Meet the Playwrights: Marcus Scott
In partnership with our friends at The CRY HAVOC Company, we are thrilled to announce that we've chosen our cohort of four playwrights for the inaugural cycle of our development series, Brave New Work. The series invites playwrights to create original works that will draw inspiration from Shakespeare's canon, but evolve into something wholly their own.
Meet the Playwrights
MARCUS SCOTT
Marcus Scott is a dramatist and journalist. Notable plays include Tumbleweed (2025 Orlando Shakes PlayFest), Sibling Rivalries, and There Goes the Neighborhood, which have collectively earned finalist recognition from the O’Neill NPC, Princess Grace Awards, Blue Ink Award, SDNPF and BAPF. Musical credits include Cherry Bomb and a commissioned adaptation of Beethoven’s Fidelio for Heartbeat Opera (The Met Museum; NY Times Critic’s Pick). Recent honors include the Robert Chelsey/Victor Bumbalo Award, a Helene Wurlitzer Foundation Residency, and finalist status for the 2025 Ryan Hudak LGBTQ+ Award, the Dramatists Guild Foundation National Fellowship, and the Many Voices Fellowship. MFA: NYU Tisch.
Which of Shakespeare's plays have you chosen as the springboard for your play? What intrigues or excites you about building on that foundation?
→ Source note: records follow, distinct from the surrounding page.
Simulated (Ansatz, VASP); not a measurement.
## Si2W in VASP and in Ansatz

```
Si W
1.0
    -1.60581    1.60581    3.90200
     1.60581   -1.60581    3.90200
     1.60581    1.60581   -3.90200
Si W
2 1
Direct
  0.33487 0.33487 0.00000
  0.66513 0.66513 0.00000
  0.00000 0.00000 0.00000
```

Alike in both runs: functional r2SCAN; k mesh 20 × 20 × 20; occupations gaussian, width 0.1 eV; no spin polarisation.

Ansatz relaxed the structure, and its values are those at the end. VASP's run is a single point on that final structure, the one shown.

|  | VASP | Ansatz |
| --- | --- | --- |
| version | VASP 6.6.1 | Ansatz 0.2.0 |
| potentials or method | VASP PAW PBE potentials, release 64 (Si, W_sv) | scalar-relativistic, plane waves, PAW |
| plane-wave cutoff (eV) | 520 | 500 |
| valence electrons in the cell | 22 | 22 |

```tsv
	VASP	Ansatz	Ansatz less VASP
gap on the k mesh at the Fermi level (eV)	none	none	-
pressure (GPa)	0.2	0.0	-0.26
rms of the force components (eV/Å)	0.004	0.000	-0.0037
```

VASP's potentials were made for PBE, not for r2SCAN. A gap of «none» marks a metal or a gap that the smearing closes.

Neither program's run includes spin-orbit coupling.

I’ve chosen The Tempest as the springboard for my play. I’m fascinated by its perturbing resolution; the way it performs forgiveness while leaving huge ethical tensions simmering under the surface. Prospero renounces his magic, but the systems of control he built over the island, over Ariel, and over Caliban are never truly interrogated. That lingering silence is what gets me. Prospero is a paranormal propagandist — a father and a playwright orchestrating reality. I wanted to explore the aftershock of that magic. What happens when the architect of the narrative disappears? When the script is gone, whose memory prevails? This play enters the space after the “happy ending” to see if liberation is possible when the language of power still hangs in the air.
Which NYC neighborhoods make you feel the most at home?
Harlem and Bed-Stuy are where I feel most at home. There’s an intellectual and sociological electricity in Harlem that feels ancestral and forward-thinking; you can practically feel the lineage of artists, culturati, organizers, preachers, dreamers in the pavement. It’s a continuum of Black brilliance where possibility feels infinite. Bed-Stuy was my first home during grad school, and it’s communal in a way you don't find elsewhere. It’s the rhythm of stoop conversations, music spilling from open windows, and "aunties" who will read you for filth before inviting you in for a homecooked meal. Both neighborhoods are meccas where ambition and authenticity coexist — places where Black nerds, artists, and strivers can just be without needing a translator.
What types of prompts or source material are you most drawn to as a playwright? How would you describe your artistic voice or point-of-view?
I’m drawn to material that interrogates power: who wields it, who enforces it, and who dares to resist it. In an era of endless reboots, I’m less interested in the repetition and more interested in the afterlife. I want to see the psychological debris left at the margins of the “canon” once the curtain falls. My work is an excavation of Black interiority. I’m fascinated by the contradictions — Silicon Valley futurists, Divine Nine social climbers, and Afropunk rockers. My voice is analytical but lyrical;
I want to deconstruct narratives shaped by capitalism and anti-Blackness to help characters reclaim what’s been stolen, whether that’s memory or self-definition. Ultimately, I believe imagination is the most radical tool we have for reclamation.